The set of functions return the over time frequency of occurrence of the words in the dictionary for the collection of articles tagged as being geolocated in a specific country, as they might be potential indicators of the topic or sentiment expressed in the article's texts. Note that the idea is not to filter out articles by searching on the article's body, headline and byline for a particular term, but to mine text from all articles indistinctively of their content.
· Before jumping directly to the code and check how to use the repository's functions here, make sure to check the constraints section below.
· The project was initially built to demonstrate the value economists may gain from a more conscious application of text mining techniques. If you ever wonder how can it be used in the field of economics, check out a simple but relevant example here.
· Don't forget to check the NYT API Terms of Service here, particularly if you are planning to use their articles for more than a learning exercise.
- The frequency of occurrence of the words in the dictionary is presented on a monthly basis even though the articles are published on a given day. Hence, the results of the text mining process are expressed in this form:
- All calculated frequencies of occurrence for each article within a month, for all months analyzed, are summed to give a monthly added frequency of occurrence which is later normalized by the amount of published articles in that given month.

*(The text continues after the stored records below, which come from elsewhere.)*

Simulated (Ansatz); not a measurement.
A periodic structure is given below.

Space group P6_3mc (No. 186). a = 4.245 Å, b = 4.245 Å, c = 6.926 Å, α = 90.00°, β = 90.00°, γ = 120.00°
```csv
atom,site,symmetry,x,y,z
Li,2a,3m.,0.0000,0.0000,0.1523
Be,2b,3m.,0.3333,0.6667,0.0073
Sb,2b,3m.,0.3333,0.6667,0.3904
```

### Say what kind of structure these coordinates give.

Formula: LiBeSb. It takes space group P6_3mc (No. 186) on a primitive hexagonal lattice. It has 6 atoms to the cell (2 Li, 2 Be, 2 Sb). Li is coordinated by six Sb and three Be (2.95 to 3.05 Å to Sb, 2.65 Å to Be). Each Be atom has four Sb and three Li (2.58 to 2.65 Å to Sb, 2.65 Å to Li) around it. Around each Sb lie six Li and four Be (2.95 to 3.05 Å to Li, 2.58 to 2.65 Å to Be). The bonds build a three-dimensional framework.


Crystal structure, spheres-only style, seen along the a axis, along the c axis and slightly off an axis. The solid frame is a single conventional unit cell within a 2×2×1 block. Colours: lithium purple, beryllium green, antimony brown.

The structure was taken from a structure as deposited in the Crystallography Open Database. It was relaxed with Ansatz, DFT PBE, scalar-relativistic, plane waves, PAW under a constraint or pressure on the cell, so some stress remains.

- Best when used for NYT foreign news articles:
-
The API allows only for 101 pages of articles of any kind for a given date. Being an American journal, the amount of articles tagged as 'local' often exceeds the pages allowed. Hence, the results lack consistency since the amount of articles left unexplored remain unknown.
-
Bear in mind that when looking for all news articles published and not filtering for a particular term, the amount of articles returned by the API increase considerably. Now, if you need to approach the construction of the article corpus differently, make sure to review the get_articles_url(...) function.
- Time resolution of the results:
- As pointed out on the first consideration, the frequency of occurrence of the words in the dictionary is presented and normalized on a monthly basis. However, feel free to adjust your resolution of interest by tuning the functions get_monthly_results(...) and visualize_results(...).